This is the tenth post exploring my 8 digital marketing priorities in greater detail. This post will focus on monitoring and optimizing your digital campaigns.
- 1- Strategic Plan
- 2- Site Web
- 3- Email newsletter
- 4- Social Media
- 5- Base Campaigns – directories
- 5- Base Campaigns – classified ads
- 5- Base Campaigns – Search Engine Marketing
- 5- Base Campaigns – Retargeting
- 5- Base Campaigns – Intent-to-buy targeting
- 6- Building and maintaining branding
7- Optimization
Any and all significant investment you make, be it personal of business related, merits that you pay attention to its performance to ensure proper working conditions and to highlight any learning that could enable you to perform better at the same or lesser cost.
This applies to online advertising as well.
All online marketing efforts, from branding to direct response campaigns, email marketing, your website, your SEO and your social media presence can all be tracked and measured.

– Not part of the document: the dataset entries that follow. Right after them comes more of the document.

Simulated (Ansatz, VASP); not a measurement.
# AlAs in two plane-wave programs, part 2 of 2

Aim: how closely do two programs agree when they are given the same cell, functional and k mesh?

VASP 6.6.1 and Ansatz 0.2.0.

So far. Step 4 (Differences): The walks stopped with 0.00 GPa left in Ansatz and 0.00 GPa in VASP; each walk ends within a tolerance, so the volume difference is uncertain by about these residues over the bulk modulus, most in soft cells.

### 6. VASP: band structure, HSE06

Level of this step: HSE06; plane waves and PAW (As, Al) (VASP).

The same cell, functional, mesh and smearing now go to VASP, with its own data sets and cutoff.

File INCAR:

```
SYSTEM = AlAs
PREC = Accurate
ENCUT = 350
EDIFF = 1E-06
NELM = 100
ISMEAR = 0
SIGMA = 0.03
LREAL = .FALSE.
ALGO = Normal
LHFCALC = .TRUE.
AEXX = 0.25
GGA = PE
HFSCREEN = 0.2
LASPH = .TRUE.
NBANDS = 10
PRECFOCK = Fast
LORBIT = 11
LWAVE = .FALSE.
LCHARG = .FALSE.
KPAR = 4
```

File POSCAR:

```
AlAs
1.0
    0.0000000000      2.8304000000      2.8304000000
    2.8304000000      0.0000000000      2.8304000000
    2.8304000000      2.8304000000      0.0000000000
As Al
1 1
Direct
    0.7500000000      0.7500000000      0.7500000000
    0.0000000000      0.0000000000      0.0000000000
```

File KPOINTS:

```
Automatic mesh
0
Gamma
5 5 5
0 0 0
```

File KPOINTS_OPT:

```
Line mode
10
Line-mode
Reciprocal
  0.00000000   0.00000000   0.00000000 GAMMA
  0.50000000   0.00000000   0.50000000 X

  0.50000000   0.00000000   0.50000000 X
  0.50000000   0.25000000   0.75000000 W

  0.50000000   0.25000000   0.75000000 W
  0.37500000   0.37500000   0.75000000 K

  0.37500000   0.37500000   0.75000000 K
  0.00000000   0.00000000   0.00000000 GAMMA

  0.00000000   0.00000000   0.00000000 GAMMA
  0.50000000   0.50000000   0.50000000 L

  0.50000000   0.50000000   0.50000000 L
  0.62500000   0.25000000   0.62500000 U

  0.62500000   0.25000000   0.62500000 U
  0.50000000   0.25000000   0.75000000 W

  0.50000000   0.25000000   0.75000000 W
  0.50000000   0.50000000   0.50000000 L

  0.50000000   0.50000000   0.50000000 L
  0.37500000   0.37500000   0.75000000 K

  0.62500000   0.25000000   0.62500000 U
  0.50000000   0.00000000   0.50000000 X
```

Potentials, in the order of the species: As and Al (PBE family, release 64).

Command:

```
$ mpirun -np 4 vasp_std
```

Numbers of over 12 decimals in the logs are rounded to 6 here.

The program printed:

Before embarking on any marketing effort, you should plan which metric or set of data points will indicate whether you are achieving your goals or not. Your goals should not change at any time during your campaign as a campaign is a set of efforts that when properly planned work together to achieve those goals. Should the goal change, your campaign will no longer be focusing on the right objective – it may need minor tweaking, or a complete stop and reorientation.
My personal cardinal rule for interactive marketing is this: there is no excuse for not completing a campaign with a higher performance than the initial plan could achieve. Explained differently, you have access to numerous reports in real time with regard to your campaign; if you do not continually tweak your campaign to weed out less performing elements (creative, formats, editorial sections or entire websites, specific hours or even days) to focus on those that perform the most, your campaign will achieve the end performance it was intended to. If on the other hand you do adjust constantly as needed, you will systematically increase the final performance of your campaign. Moreover, you will gain insight and learning to better plan your next campaigns.
This is not something most marketers are used to doing, beyond the traditional post campaign analysis. This constant tweaking takes time but it yields results you would otherwise not have achieved.
Please be careful to build your own benchmarks per product or service, per brand, calendar period, per website (type) and most importantly by campaign type: branding vs. direct response. This later recommendation is particularly important if you report all your campaigns with a cost per acquisition metric which can allow you to compare across platforms, formats and editorial environments. Branding campaigns don’t tell consumers to buy now as do direct response campaign (I’m simplifying things here) so you cannot in all fairness compare one campaign type’s metrics with the other type.